Every new gadget or improvement separates me a bit farther from other human beings. It’s not just because I am a solitary writer working at home – our culture as a whole is dedicated to the personal.
If I’m a salaried employee nowadays, I will probably drive alone in a car to a suburban parking lot and go to work alone in a cubicle. Commuting and working used to be group experiences. If I’m commuting on a trolley, bus or subway car, I’m in a group, part of a temporary community of people who all have the same purpose – getting to work or going home. Even though the group’s membership changes from stop to stop, we cohere around a shared interest in getting safely and quickly to our destinations. If I’m on public transportation, I notice the people around me – who’s sitting, who’s standing, what place should I take? I am physically just one among many. Nowadays, because I prefer to be alone in my car, I rarely use public transportation.
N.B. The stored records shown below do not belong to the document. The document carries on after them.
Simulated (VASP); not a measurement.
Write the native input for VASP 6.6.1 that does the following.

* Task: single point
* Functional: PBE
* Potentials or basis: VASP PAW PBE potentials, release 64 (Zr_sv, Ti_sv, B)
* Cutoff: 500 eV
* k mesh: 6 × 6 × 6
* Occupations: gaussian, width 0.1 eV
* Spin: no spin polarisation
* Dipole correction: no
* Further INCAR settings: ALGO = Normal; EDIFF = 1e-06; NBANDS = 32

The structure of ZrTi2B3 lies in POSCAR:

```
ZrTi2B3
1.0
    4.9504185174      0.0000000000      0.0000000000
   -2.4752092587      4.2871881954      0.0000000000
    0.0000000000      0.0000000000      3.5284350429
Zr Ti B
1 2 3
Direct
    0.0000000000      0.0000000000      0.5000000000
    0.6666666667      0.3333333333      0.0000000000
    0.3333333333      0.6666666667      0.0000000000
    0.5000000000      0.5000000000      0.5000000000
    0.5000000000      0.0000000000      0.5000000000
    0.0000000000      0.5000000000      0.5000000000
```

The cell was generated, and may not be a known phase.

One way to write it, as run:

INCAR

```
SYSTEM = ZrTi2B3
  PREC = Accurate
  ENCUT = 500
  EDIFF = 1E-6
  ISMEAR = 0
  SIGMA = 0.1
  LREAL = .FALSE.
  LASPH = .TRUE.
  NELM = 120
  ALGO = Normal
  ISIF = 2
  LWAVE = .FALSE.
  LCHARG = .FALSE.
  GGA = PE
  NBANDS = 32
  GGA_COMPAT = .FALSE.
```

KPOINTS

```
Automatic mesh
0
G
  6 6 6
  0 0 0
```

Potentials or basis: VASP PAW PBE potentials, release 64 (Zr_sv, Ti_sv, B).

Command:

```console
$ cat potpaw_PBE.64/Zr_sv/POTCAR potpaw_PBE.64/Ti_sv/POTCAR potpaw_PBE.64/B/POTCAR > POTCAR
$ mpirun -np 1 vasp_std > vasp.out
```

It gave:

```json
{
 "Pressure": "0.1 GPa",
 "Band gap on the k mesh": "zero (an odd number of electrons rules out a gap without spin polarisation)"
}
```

And we are much more likely to work alone. Not so long ago in America, most people worked on factory or office floors, places where they could see co-workers. Open offices are long gone, replaced by spaces partitioned into gray modules built of portable slabs. When we sit down, we are meant to be useful as individuals. And few of us have factory jobs, and even there we are likely to be operating an individual workstation, interacting with a computer, not another worker.
I played on the street, just another kid among the half a hundred who lived on our block. I stepped outside our row house and surveyed the gangs to look for my pals. My older brother had a different group of pals, and the girls had their little packs. But the street was everyone’s, the place we shared, where we came together to play. A computer game can be played without playmates.
At the dinner table, each of us can use our smart phones.We entertain ourselves alone by listening to songs of our choosing through personal earpieces. We stream the shows that we alone want to watch and view them on our personal phones, televisions, and computers. We go to fewer concerts every year, and movie theatres may soon be obsolete. You can have food brought to your door, order your clothing from Amazon. Why go out?
We must prefer it this way, else we wouldn’t keep building suburbs, buying the electronic gadgets and the cars. I guess we crave personal space. But if we don’t routinely share spaces with others, it has to affect our sense of self and how we understand our place in the community, our sense of common humanity.
Technology is just a fancy word for tools. From the beginning, since our hominid ancestors used sticks to scratch their backs, we make tools to enhance our individual capabilities. Every new technological advance enhances our individual power more precisely But, ultimately, as our capabilities are enhanced, we need others less and less. Where will it end?